Experts: Workforce investment today saves dollars tomorrow

By growing organic agency capabilities, agencies will have options in the future to use contractors or apply federal employees' skill to acquisition and oversight.

Agency officials must invest in their workforce, even in these times of shriveling budgets, to ultimately save money down the road, said several federal procurement experts at a Congressional committee hearing.

An organic government employee base with adequate skills is the alternative to over-reliance on contractors, and could be the key to reducing fraud and waste in contingency operations, the members of the Commission on Wartime Contracting in Iraq and Afghanistan told the House Oversight and Government Reform Committee on Oct. 4. But it requires investment now, despite tight budgets.


Related coverage:

Procurement shops to become more automated

DOD tripped up by low staffing, poor planning


“There has to be some spending to save money,” said Dov Zakheim, a commissioner and former Defense Department comptroller and chief financial officer.

In the same vein, Rep. Gerry Connolly (D-Va.), a member of the House committee, said the government could have saved the at least a portion of the money wasted because of poor contracting in the decade-old contingency operations in Iraq and Afghanistan.

The Government Accountability Office too blames DOD’s lack of planning for workforce shortfalls—including the number of employees at the Defense Contract Audit Agency—along with contractor accounting problems. The two problems are costing DOD money due to delayed audits of the contractors’ incurred costs.

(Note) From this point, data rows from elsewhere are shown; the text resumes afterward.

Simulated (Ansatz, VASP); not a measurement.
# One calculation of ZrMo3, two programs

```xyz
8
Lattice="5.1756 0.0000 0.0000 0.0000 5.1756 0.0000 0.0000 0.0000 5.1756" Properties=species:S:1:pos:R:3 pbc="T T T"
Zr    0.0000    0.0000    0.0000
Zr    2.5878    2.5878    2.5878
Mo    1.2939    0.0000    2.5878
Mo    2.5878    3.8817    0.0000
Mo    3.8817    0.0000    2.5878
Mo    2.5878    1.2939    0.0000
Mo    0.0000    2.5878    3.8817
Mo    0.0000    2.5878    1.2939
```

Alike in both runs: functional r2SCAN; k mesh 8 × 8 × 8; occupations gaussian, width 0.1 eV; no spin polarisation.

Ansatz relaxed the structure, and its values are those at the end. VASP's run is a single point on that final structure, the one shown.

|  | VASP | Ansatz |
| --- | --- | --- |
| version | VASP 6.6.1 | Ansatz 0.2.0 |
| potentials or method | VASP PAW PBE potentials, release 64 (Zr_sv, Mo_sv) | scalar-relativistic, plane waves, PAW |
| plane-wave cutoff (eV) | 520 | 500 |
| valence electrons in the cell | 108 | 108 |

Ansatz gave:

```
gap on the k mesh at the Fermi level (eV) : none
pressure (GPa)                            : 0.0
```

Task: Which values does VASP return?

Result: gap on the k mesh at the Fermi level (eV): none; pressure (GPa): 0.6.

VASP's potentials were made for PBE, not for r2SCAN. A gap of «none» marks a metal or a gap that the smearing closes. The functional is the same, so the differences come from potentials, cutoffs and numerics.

Zakheim told the House committee that DCAA needs auditors, and without them, the government is bearing the cost of delayed audits and contracts that are not properly closed.

"If you don't have auditors, you don't have audits. It's as simple as that," he said.

However, procurement experts say officials opt to cut training and other resource investments in the workforce during tough financial times. Some agencies have already halted hiring new workers to survive these times, just as senior Obama administration officials say the acquisition workforce is in dire need of some support troops. A new policy from the Office of Federal Procurement Policy tells agencies to improve their in-house skills to do work that is suited for government workers.

“I’d like to think the acquisition workforce will be better trained and that the role of acquisition professionals will evolve to that of a business adviser, rather than a buyer,” said Larry Allen, president of Allen Federal Business Partners. “We’ve been saying that, though, for at least a dozen years now.”

But the budget crisis hopefully will make federal officials think of savings further out, rather than immediately, if they allocate resources to their employees, said Katherine Schinasi, commissioner and former GAO managing director for acquisition and sourcing management.

“It’s a perfect time to make an investment,” since the dividend pays off in the end with savings, she said.